[dm-devel] [RFC PATCH 14/16] multipath.rules: find_multipaths+ignore_wwids logic

Tue Jan 30 23:40:16 UTC 2018

On Tue, Jan 30, 2018 at 02:07:57PM +0100, Martin Wilck wrote:
> On Mon, 2018-01-29 at 16:28 -0600, Benjamin Marzinski wrote:
> > On Fri, Jan 26, 2018 at 06:29:04PM +0100, Martin Wilck wrote:
> > > On Thu, 2018-01-25 at 07:40 -0600, Benjamin Marzinski wrote:
> > > > 
> > > > Possibly another option is to check if something else is using
> > > > the
> > > > device
> > > > and to not claim the device in this case. That will solve the
> > > > initramfs
> > > > case, with is the really bad one.
> > > 
> > > I agree it's bad, but AFAICS "i" only eliminates a part of the
> > > problem.
> > 
> > I agree "i" isn't a perfect solution.  But adding code to never claim
> > a
> > device that is currently in use will help things, regardless of any
> > other changes we do or whatever mode we are in.  If we are in
> > agreement
> > that reassign_maps isn't safe, then there's never a good reason for
> > multipathd to set up on a path that is already in use. If we don't do
> > that, then we should never claim these paths either. 
> 
> If a path is in use, multipathd fails to claim it. I've been pondering
> to simply try "open(device, O_EXCL)" to test for "is in use". 
> If the open() fails, the problem is to determine whether the device is 
> permanently in use (e.g. already mounted or claimed by MD) or only
> temporarily (because some other process is probing it at the same time
> as us). Retrying, at least over more than a minimal time span, is out
> of the question. Maybe multipathd could try to claim a single-path map
> (if should_multipath is true), and just try the open() call in the case
> of failure, to test whether the reason for the failure was that the
> path was in use.

I was hoping that there was a better way to find this out than actually
going through with an exlcusive open, but I don't see one. I'm not a big
fan of exclusively opening every multipathable device on every event,
even if its just for a second. I'm worried that this could make things
like mounting a device fail, because an event happened on the device,
and multipath was holding it open exclusively at the same time that
mount tried to grab it exclusively.

To speak to your worry, I can't find too much that does hold a device
open exclusively for a short period of time. I wrote this systemtap
script to check 

******

probe kernel.function("blkdev_get") {
	if ($mode & 0x80) {
		printf("%s(%d) opened %d:%d EXCLUSIVELY with %x\n", execname(), pid(), MAJOR($bdev->bd_dev), MINOR($bdev->bd_dev), $mode)
	}
	else {
		printf("%s(%d) opened %d:%d with %x\n", execname(), pid(), MAJOR($bdev->bd_dev), MINOR($bdev->bd_dev), $mode)
	}
}

*****

after discovering, mounting, and trying other commands with some devices,
the only things that I found which do temporary exclusive opens are lvm
commands like (pv|vg|lv)(create|remove). But I'm sure I missed other
cases.

Without the ability to not claim devices that are currently being used,
"FIn" can easily run into problems. Imagine multipath claiming a single
path device, and then timing out and unclaiming it, and having the
device get mounted. Later another path shows up. Multipath will claim
that one too, but multipathd will fail to assemble on it, since the
other path device is in use.  However the next time an uevent occurs for
the mounted path device, multipath will claim it again since it does
have two paths (right?), setting it and its partitions to not ready.
This can cause systemd to auto-unmount them.

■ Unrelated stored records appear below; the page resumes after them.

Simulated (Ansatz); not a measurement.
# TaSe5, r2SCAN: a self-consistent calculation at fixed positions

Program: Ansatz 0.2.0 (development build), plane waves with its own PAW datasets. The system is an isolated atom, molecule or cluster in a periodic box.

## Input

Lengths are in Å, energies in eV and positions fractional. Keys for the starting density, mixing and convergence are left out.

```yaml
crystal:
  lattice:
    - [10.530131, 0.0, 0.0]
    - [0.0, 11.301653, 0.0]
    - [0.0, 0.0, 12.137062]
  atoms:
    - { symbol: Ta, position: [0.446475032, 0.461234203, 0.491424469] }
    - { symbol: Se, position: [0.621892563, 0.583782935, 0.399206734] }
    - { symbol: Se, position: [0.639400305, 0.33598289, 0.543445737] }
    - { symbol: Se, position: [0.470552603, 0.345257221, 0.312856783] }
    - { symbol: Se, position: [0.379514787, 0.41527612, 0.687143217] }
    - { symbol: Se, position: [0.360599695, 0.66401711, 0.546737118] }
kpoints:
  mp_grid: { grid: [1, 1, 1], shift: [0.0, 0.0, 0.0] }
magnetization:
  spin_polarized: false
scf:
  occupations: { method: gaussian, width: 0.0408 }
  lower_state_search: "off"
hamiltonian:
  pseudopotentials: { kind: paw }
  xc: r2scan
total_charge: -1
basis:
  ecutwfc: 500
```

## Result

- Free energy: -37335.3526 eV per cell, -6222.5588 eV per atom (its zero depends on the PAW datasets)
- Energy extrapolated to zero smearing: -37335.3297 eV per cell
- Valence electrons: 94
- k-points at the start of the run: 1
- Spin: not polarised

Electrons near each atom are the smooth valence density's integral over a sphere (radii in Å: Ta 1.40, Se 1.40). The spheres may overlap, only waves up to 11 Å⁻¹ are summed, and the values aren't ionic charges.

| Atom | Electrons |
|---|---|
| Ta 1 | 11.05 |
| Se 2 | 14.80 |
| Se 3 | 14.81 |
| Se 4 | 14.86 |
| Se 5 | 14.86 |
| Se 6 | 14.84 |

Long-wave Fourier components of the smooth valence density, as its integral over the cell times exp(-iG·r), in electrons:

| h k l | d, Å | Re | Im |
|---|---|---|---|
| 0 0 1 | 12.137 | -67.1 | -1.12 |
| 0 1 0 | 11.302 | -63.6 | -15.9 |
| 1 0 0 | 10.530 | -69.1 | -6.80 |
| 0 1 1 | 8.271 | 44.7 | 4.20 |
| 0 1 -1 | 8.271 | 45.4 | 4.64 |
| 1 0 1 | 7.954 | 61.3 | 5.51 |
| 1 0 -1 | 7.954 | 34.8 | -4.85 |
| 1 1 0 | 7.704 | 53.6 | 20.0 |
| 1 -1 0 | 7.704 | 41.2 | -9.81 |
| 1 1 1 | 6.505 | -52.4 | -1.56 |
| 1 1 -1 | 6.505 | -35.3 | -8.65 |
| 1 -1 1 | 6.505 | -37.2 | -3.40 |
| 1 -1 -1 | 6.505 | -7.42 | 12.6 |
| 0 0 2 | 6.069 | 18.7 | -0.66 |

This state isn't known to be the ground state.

Possibly, multipath could only use "FIn" criteria the first time it
claims a device, and after that, switch back to "Fin" criteria. That
would solve this case, although there might still be a problem after
switching from the initramfs. 

> Btw, I've been wondering what the additional "in use" logic based on
> lock_multipath()/flock() is useful for these days. We can either grab a
> path (which comes down to open(..., O_EXCL)), or we can't. It seems odd
> to have an additional, not fully equivalent "in use" logic
> (lock_multipath() success doesn't imply subsequent O_EXCL succcess!). 
> 
> IMO we should determine if we're supposed to grab the path
> (should_multipath(), using the best heuristics we can), and if yes, we
> should immediately do so without doing other checks first. If that
> fails, we might either retry or fall back. Once we have the O_EXCL fd,
> we may  also (try to) flock() the paths to notify other processes using
> flock(), but that would be fully optional.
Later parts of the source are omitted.